Details
-
Bug
-
Resolution: Fixed
-
Major
-
None
-
None
-
None
-
3
-
6422
Description
There are many logs like the following,
Mar 16 07:36:11 n007 kernel: LustreError: 11-0: an error occurred while communicating with 10.55.32.2@o2ib. The ost_connect operation failed with -16
10.55.32.2 is oss3-ib and is responsive to ping and ssh.
Also, oss4 rebooted last Wednesday evening and now its disks are mounted on
oss3.
How do we make the disks for oss4 migrate from oss3 to oss4? Anything else I should check to debug this?
Customer tried rebooting oss4 and halting oss4 which didn't seem to help. The issue eventually cleared for unknown reasons and the filesystem became responsive again (with the oss4 disks still on oss3).
This again happens over the weekend multiple times. What happens is that one oss server declares the other is dead (due to high load?) and takes over the disks (and reboots the other node, by design). The Lustre filesystem is then unavailable. The node that took over the disks has an extremely high node. This happened to both sets oss1/oss2 and oss3/oss4 Thursday night/Friday morning. I just had to reset oss1 this morning so it would give up the disks it took over from oss2 on Saturday morning. The cluster is unusable when this situation happens.
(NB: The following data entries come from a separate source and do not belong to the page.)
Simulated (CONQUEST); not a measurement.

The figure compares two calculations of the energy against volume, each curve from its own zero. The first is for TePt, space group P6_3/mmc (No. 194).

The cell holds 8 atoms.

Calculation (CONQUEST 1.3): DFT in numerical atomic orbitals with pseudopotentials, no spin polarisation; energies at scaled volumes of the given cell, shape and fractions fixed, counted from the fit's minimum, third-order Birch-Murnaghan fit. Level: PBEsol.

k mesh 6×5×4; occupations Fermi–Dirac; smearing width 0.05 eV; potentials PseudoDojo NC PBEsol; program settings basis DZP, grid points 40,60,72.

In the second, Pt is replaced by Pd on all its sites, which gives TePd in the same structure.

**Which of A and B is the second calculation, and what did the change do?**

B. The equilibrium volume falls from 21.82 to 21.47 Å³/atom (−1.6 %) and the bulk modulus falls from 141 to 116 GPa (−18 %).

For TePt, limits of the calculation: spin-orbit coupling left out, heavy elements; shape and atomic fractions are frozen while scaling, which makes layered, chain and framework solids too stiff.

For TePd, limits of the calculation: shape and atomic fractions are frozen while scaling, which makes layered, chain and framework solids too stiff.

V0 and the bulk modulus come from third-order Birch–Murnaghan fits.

Adjustments have been made that we hope will help prevent this issue from reappearing so often. For the HA heartbeat we tripled the timeouts so 30 seconds is now a warning and the time to
declare a node dead is now 90 seconds. For Lustre we enabled striping with a stripe count of 8 and stripe size of 4MB.
Do these values seem reasonable? Or should they, for example, increase the stripe count to 24 so it is across all the OSTs?